Ryman profit up 13% as fee income jumps, portfolio value climbs
Ryman Healthcare, the retirement village operator whose shares have jumped by more than a third this year, boosted annual profit 13 percent as increased sales of units lifted its fee income and as the value of its property portfolio continued to climb.
Net profit rose to $136.7 million, or 27.5 cents per share, in the 12 months ended March 31, from $120.8 million, or 24.3 cents, a year earlier, the Christchurch-based company says in a statement.
Underlying profit, which strips out unrealised movements in the value of its property portfolio and non-cash items, advanced 19 percent to $100.2 million.
Revenue climbed 17 percent to $181.3 million, with care fees up the same amount to $148.4 million and management fees also gaining 17 percent to $32 million.
Ryman lifted its sales of occupation rights 26 percent to 985, worth some $345.6 million. Of that, new units rose 35 percent to 506 and resales of existing rose 18 percent to 479.
"It's an outstanding result and marks another very successful year of growth for the company," chairman David Kerr says. "You can expect to see more land acquisitions in the year ahead as we lift our New Zealand landbank from three to four year's stock."
Ryman has bought a new site in Auckland's Birkenhead to add to its existing 25 villages serving more than 7000 residents. It has also started building its first village in Melbourne.
The retirement village operator had 3791 retirement village units as at March 31 from 3274 a year earlier, with care beds rising to 2400 from 2174. Its landbank for new development flagged 1757 new units and 645 new care beds.

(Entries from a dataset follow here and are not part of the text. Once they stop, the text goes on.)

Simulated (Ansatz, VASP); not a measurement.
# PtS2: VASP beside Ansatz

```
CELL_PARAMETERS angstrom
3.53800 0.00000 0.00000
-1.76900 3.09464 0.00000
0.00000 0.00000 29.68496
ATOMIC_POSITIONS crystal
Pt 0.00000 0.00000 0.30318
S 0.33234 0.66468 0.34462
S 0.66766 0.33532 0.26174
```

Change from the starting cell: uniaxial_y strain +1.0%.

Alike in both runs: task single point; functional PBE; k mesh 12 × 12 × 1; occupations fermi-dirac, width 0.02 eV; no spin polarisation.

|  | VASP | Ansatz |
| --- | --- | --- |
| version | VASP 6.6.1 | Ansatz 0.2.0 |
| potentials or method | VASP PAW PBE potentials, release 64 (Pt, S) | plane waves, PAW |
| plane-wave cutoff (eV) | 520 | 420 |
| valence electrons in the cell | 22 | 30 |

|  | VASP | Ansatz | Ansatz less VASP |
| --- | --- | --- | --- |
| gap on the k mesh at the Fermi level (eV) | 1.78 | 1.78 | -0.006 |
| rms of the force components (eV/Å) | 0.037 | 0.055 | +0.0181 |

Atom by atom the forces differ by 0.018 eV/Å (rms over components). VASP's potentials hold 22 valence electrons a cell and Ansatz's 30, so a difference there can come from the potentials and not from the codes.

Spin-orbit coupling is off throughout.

The board declared a final dividend of 5.4 cents per share, taking the annual return to 10 cents compared to 8.4 cents a year earlier. The dividend has a record date of June 7 and will be paid on June 21.
The shares were unchanged at $6.24 yesterday, valuing the company at $3.13 billion by market capitalisation. The stock is rated an average 'outperform' based on six analyst recommendations compiled by Reuters, with a median target price of $4.50.
Ryman boosted operating cashflow 31 percent to $222.2 million, with a 30 percent gain in receipts from residents. That outpaced the 20 percent growth in payments to suppliers and employees, though was behind the 38 percent lift in payments to residents.
That cashflow let Ryman self-fund its building activity, and it built 517 new units and 226 care rooms during the year.